In 2018, the Jawaharlal Nehru Students’ Union elections saw the highest voter turnout since 2012 – about 68% – and an increase of nearly 10 percentage points over last year.

Abandoned by science schools

The Akhil Bharatiya Vidyarthi Parishad is blaming the election committee and the banding together of the Left groups for its loss. Evading questions on why the science students did not come through for them, Pandey said that his is actually the “largest organisation on campus” and have been defeated only because four organisations have contested together “in fear of the ABVP’s popularity”. He is right. Left Unity was formed in response to the tumult on campus in 2016 wrought in part by an ascendant Parishad and has inducted new partners every year.

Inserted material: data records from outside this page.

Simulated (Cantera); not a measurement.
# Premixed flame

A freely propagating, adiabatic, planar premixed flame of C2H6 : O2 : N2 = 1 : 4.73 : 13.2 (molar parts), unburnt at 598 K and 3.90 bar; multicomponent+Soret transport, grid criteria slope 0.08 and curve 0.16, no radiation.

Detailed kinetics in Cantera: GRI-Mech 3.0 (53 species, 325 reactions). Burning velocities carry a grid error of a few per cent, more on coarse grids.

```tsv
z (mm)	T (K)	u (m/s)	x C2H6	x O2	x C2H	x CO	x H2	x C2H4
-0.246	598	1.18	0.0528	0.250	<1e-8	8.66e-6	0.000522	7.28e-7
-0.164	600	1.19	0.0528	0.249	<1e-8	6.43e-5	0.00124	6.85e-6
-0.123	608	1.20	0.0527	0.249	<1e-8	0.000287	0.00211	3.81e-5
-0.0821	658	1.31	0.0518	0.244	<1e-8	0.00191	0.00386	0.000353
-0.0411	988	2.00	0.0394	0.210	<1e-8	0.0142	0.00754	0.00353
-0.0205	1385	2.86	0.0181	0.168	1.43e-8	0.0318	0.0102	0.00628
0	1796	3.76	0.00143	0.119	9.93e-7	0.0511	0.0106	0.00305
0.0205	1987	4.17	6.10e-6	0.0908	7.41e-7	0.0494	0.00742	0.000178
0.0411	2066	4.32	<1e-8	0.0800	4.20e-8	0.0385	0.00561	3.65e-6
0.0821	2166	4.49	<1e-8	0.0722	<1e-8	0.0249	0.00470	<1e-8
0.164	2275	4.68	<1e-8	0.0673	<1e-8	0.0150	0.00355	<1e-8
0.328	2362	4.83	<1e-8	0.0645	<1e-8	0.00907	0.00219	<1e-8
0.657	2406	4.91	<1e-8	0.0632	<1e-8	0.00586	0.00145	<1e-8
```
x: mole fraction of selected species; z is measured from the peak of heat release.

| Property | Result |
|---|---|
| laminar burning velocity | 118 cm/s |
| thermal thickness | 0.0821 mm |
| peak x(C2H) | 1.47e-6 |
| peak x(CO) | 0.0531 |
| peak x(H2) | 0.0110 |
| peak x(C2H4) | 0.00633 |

But the Left groups have a different explanation for science students abandoning the Parishad. They believe that the Parishad’s response to allegations of sexual harassment against a faculty member sympathetic to them had a role to play. These came to light in March. “It was like any other harassment case but the way the ABVP, the university administration and the BJP administration worked to protect the professor showed students that getting ABVP out was the only way to be rid of this professor,” said Dinesh, a research scholar in the Centre for Historical Studies.

A member of the All India Students’ Association alleged that the Parishad complained against the election committee only after a loss in the science schools seemed imminent, although Pandey said that the Parishad had been unhappy for some time. “This election committee cancelled our Janmashtami programme even though the organisation’s name was nowhere on the posters,” he said. “Then they deliberately started the presidential debate at midnight so that the ordinary students left and did not hear our speeches at all.” The presidential debate, a longstanding JNU tradition, has always been a late-night affair but the Parishad’s main allegation is that the election committee did not count the science school votes for the central panel in the presence of the Parishad’s counting agents.

On counting

Unlike Delhi University, Jawaharlal Nehru University’s election committee is composed entirely of students. Counting usually begins the same day as polling and continues – through days and nights – till the results are declared. Through that entire process, students belonging to different groups stay parked outside the counting centre – typically the building of the School of International Studies – and keep track of the trends. The election committee calls counting agents from each party for transparency but sometimes they fail to show up on time. Once the ballot box is opened, the agents for that round are not allowed inside. This, according to a former union-member who was on campus till the 2017 elections, is a common occurrence. “Last year BAPSA’s counting agents were not allowed to go in,” he said, referring to the Birsa Ambedkar Phule Students’ Association.

This year, the Parishad’s counting agents were absent from the centre when ballots from the science and special centres were counted. This, Pandey contended, was in violation of the Jawaharlal Nehru University Students’ Union constitution and alleged that the election committee had become a “fifth partner” in Left Unity. At about 3 am on Saturday, he and a few others entered the counting centre in protest.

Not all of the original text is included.